To Buy or Lease a New Car

Key Takeaways

  • Leasing limits your mileage, but you don’t tie up cash, you drive a late-model car, repairs are limited, and you don’t have to sell.
  • Buy if you’re looking at used vehicles that you plan to drive for three-plus years and you don’t expect major lifestyle changes.

As many of you know, I like to keep things simple. I learned a long time ago that 95 percent of fear is caused by two factors: Either we’re afraid we’re not going to get what we want, or we’re afraid we’re going to lose what we already have.
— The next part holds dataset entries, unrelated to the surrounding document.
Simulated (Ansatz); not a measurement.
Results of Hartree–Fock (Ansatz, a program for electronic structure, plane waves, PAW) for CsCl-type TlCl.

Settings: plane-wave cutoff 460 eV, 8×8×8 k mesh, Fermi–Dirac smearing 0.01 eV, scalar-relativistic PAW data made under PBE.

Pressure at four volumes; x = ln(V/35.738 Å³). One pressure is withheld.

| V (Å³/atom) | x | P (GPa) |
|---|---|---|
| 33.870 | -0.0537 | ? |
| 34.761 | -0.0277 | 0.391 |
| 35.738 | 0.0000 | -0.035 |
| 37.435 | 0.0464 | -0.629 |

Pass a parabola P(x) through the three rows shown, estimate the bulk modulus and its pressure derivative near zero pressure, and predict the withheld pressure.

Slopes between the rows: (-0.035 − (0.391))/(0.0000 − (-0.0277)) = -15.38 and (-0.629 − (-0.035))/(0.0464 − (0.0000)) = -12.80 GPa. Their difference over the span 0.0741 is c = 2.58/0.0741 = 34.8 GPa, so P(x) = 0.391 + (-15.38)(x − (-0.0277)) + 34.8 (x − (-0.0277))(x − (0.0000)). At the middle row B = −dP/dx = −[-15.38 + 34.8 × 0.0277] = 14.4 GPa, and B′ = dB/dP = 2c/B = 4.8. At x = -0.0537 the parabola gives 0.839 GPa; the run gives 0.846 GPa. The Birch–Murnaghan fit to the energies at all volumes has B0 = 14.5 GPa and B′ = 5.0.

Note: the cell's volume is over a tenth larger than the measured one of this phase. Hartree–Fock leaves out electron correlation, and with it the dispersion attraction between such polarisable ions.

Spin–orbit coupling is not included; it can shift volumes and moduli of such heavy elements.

Let’s take the decision about leasing versus buying a car. There are three questions you need to answer:

  1. Are you buying used? If so, then don’t lease.
  2. Are you going to drive the car for more than three years? If the answer is yes, then you probably shouldn’t lease.
  3. Are you going to have a major lifestyle change in the next three years requiring a bigger car, a different kind of car, or driving a lot more than you usually do? If that’s the case, then don’t lease.

Deconstructing a lease

So if you answered no to any of the questions above, a lease could make more sense. But, what really is a lease? It’s an agreement between the manufacturer, the financial institution, and you to let you drive their car for a preset time period—typically three years—then return the car to the dealer when the term is up. Your monthly payment is determined by the maximum number of miles that you plan to drive the car each year—typically 12,000 to 15,000—as well as your credit rating, and the residual value of the car set by the manufacturer based on those factors. Typically, a lease will cost you $10 to $30 less per month than a car loan, but there are other pros and cons to consider.

Leasing pros and cons

First, the pros. You get the full three-year manufacturer’s guarantee from the automaker. Also, you don’t have to pay for major maintenance, such as brakes and new tires. Third, you don’t have to worry about the value of the car. You’re going to turn it in at the end of the lease term. Fourth, you’re not locked into a 72-month car loan.

What are the cons of leasing? First, leases are tough to cancel prematurely. You sign a lease and you’re locked into driving that car for three years. Second, you can’t sell the car or trade it in, and there is a penalty of 15 to 20 cents for every mile you drive over the maximum mileage that you agreed to when you signed the lease. Finally, you’re handcuffed by your lease terms and the vehicle selected, which can be problematic if you have a major lifestyle change during the three- to five-year term of your lease.

Before signing on the dotted line for your next vehicle, go through the three questions above and make sure you go through the pros and cons carefully.